On the other hand, wouldn't using this disaster as a big blight-cleaning taking incentivize bad disaster relief at all levels? Has this already been happening in New Orleans? Was it why the levee was so vulnerable in the first place?
|9.8.05 @ 8:00AM|#
"I've never been able to figure this out; while I'd certainly steal food to feed my family, I don't understand how it gets such an easy out from the "property rights" argument."
It actually is a very difficult question when you have government enforcement of property rights - when the government subsidizes your enforcement of your property rights. In such a situation, the decision is taken from the realm of personal responsibility and economics and injected into politics.

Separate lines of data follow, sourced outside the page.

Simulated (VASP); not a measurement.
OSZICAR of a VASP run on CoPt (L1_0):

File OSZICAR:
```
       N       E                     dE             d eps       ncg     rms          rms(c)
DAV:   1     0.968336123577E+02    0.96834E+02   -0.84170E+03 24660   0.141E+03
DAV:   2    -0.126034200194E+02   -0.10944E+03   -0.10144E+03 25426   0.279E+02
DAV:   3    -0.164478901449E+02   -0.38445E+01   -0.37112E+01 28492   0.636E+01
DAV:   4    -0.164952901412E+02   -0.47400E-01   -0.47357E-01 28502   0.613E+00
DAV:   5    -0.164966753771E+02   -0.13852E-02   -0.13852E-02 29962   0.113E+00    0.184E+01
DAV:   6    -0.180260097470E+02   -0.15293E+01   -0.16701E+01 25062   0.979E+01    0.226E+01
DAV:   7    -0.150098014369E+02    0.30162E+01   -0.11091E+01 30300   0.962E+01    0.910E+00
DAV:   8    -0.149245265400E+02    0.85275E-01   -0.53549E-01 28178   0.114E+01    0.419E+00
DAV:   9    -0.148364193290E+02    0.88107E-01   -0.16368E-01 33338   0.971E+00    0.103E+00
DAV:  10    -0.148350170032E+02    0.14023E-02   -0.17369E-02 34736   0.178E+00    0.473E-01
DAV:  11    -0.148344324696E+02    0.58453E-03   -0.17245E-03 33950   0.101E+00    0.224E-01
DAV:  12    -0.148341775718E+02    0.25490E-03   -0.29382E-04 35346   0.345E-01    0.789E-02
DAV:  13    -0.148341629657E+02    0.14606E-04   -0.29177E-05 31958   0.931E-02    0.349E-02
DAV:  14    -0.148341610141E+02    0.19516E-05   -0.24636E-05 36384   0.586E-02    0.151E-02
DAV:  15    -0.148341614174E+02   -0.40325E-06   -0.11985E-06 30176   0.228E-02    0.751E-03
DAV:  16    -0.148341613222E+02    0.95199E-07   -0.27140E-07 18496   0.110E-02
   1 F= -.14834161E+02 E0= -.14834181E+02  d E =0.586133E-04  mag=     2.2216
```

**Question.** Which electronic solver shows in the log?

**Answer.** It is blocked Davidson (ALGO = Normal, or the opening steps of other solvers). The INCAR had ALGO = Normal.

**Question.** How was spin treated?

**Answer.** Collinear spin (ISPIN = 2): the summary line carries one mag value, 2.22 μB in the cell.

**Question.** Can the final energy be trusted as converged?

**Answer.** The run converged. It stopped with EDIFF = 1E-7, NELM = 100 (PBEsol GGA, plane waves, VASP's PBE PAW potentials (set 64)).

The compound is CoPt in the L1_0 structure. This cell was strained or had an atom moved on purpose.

Where an individual is responsible for enforcing his own property rights (i.e., must bring a suit in replevin with his own funds), it's a question of personal morality and economics. Do you as a person feel comfortable suing someone for eating food that you had already lost? Further, if you had insured your stock (as a responsible individual) - you pass the loss to insurance company, so there is less incentive economically to recover the loss, and even the insurance company will have to think twice about possible PR hits for suing under such circumstances.
I guess it's just the difference between being libertarian and a libertine - just because you're allowed to do something, doesn't mean that it is moral. And it doesn't mean that others can't find you reprehensible for your actions.
|9.8.05 @ 8:49AM|#
But that, quasibill, just suggests that it's a matter of the sought damages being worth less than what it would take to obtain them, not that taking food from someone else's fridge is okay (so long as the circumstances warrant it).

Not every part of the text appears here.